USDA issues new rule for COOL |

USDA issues new rule for COOL

DTN file photoCOOL applies to fresh or frozen food sold at the retail counter and excludes restaurants or processed foods such as pre-cooked meat products.

OMAHA (DTN) – USDA has sent an interim final rule to the Federal Register to ensure country-of-origin labeling will go into effect after Sept. 30.

On Monday, USDA officials sent a 233-page rule to the Federal Register for publication Aug. 1 that will ensure a 60-day comment period before country-of-origin labeling goes into effect Sept. 30 for most meat products, including beef, pork, chicken and lamb.

The rule spells out how meatpackers and retailers must verify the country of origin of livestock and poultry to comply with the law. Packers, in turn, will be requiring more information from livestock producers to define the origin of animals.

COOL has been controversial since it became part of the 2002 farm bill. Livestock producers in Canada and Mexico have expressed concern that the new law would hurt the trade of Canadian and Mexican livestock and meat from those countries. Canadian officials have threatened to sue the U.S., arguing the law violates the North American Free Trade Agreement.

COOL was delayed after the 2002 farm bill, but USDA had targeted Sept. 30, 2008, as a start date and began issuing regulations for that. The 2008 farm bill included industry changes to COOL and added products, such as chicken, for labeling. That forced USDA to create a new interim final rule that would allow industries involved in new products under the labeling rule to comment.
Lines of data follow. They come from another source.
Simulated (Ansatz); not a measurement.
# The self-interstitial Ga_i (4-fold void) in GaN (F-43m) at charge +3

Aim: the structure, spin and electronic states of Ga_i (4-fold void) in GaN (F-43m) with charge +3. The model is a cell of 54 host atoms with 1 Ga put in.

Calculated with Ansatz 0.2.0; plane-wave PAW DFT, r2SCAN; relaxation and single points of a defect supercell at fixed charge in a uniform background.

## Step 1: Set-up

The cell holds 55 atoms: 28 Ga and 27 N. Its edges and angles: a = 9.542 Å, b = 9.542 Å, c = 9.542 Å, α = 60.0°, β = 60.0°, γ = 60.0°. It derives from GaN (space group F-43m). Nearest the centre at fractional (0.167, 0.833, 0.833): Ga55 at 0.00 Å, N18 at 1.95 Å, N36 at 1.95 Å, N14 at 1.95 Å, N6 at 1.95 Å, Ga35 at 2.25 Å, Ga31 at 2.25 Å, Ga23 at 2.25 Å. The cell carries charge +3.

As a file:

Acknowledging the challenges with verifying country of origin without written rules, USDA stated the rule will not apply to meat products processed before the Sept. 30 date.

COOL applies to fresh or frozen food sold at the retail counter and excludes restaurants or processed foods such as pre-cooked meat products.

One of the most divisive battles over COOL within the meat industry was how to label ground products such as hamburger. The law requires labeling any country on the package where meat may have come from to make the ground meat, but does not require detailed percentages defining how much meat came from animals of any individual country.

In its interim final rule, USDA stated the department “continues to look for ways to minimize the burden associated with this rule” in terms of proving the origin of an animal. Meatpackers that slaughter animals that are part of the USDA National Animal Identification System may be allowed to rely on the presence of an official eartag and accompanying markings, such as the “CAN” for Canada or “M” for Mexico brands.

Retailers must maintain records for one year showing the commodity’s country of origin and must be made available to USDA for inspection.

Under the 2008 farm bill, there would be three different labels spelling out the origin of the meat. One states “Product of the U.S.,” meaning the meat came from an animal that was born, raised and processed in the U.S.

A second label will be used for meat from an animal that moved across national borders, such as a Canadian feeder pig or Mexican steer that was fattened and processed in the U.S. Meat from those animals would be labeled, for instance, “Product of the U.S. and Mexico.”

A third label will be used for products such as ground beef, in which meat may be used from carcasses of U.S., Canadian or Mexican cattle as well as meat trimmings from New Zealand. That label may state “This product contains meat from the U.S., Canada, Mexico and New Zealand.” It would not require percentages to break down how much meat came from which country.

The COOL law will affect beef, including veal, lamb, pork, chicken, goat, wild and farm-raised fish, shellfish, peanuts, pecans, ginseng and macadamia nuts.